So this is how I remember huge chunks of the Libyan desert – seemingly endless rough gravel plains, extending as far as the eye can see in every direction.
What this photo actually shows is a stretch of the Libyan-Algerian border about 90 miles (140 km) south of Ghadames. Libya is on the left, Algeria is to the right, as if you couldn’t tell for yourself! The Land Rover serves to show the scale of the ‘gravel’.
If you had a reasonable imagination your could picture the landscape as rolling grasslands. When you did that, ancient stone-age art that some would see from time-to-time depicting lions, giraffes, antelope and other animals started to make sense. Personally, I never saw any but we had a sister crew working a further 250 miles south (east of Ghat) where they reported several findings.
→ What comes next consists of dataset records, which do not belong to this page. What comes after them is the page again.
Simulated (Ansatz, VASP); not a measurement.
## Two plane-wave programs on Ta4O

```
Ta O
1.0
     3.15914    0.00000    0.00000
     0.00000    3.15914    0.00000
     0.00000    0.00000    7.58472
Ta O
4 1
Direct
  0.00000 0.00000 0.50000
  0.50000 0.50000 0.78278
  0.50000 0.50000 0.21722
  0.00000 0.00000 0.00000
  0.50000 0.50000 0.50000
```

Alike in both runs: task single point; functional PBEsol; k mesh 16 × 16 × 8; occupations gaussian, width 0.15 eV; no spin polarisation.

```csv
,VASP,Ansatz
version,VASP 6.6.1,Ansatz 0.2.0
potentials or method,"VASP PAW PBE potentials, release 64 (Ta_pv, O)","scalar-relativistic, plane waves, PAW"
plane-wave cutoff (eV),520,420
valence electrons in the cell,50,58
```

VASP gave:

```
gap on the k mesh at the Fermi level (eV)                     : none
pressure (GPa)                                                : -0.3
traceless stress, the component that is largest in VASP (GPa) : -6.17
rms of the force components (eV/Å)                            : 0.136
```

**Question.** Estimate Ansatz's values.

The long wheelbase 109″ series 3 Land Rover was a true classic. It remained in production from 1971 through 1985! Although the Series III came standard with upholstered interiors on the doors, we used to specify the older, plain doors from the prior Series IIA. Less to go wrong so lower maintenance costs. One key to it’s off-road capability was the design decision to place the front wheels as close to the front of the vehicle as possible. For the longest time I thought only the British could fit a desert-bound vehicle with black plastic seats. Then one day when some locals stopped by in their Land Cruiser, I learned that the Japanese thought that was a good idea too. It wasn’t.
Our Land Rovers were not air conditioned. Air conditioners were also just extra, expensive, things to go wrong and our Land Rovers were under-powered as it was without an AC dragging off more horsepower. I recall one co-worker complaining about the lack of AC so the mechanics removed the top halves of the two doors!
One upside of being under-powered was it was difficult to go fast on the highway. I’m sure, particularly given my later experiences in South Africa, that we’d have had far more wrecks if we’d had more powerful engines. It also forced us to take the less adventurous routes in most cases, saving wear and tear on the vehicles also, not that we didn’t keep the mechanics fully employed!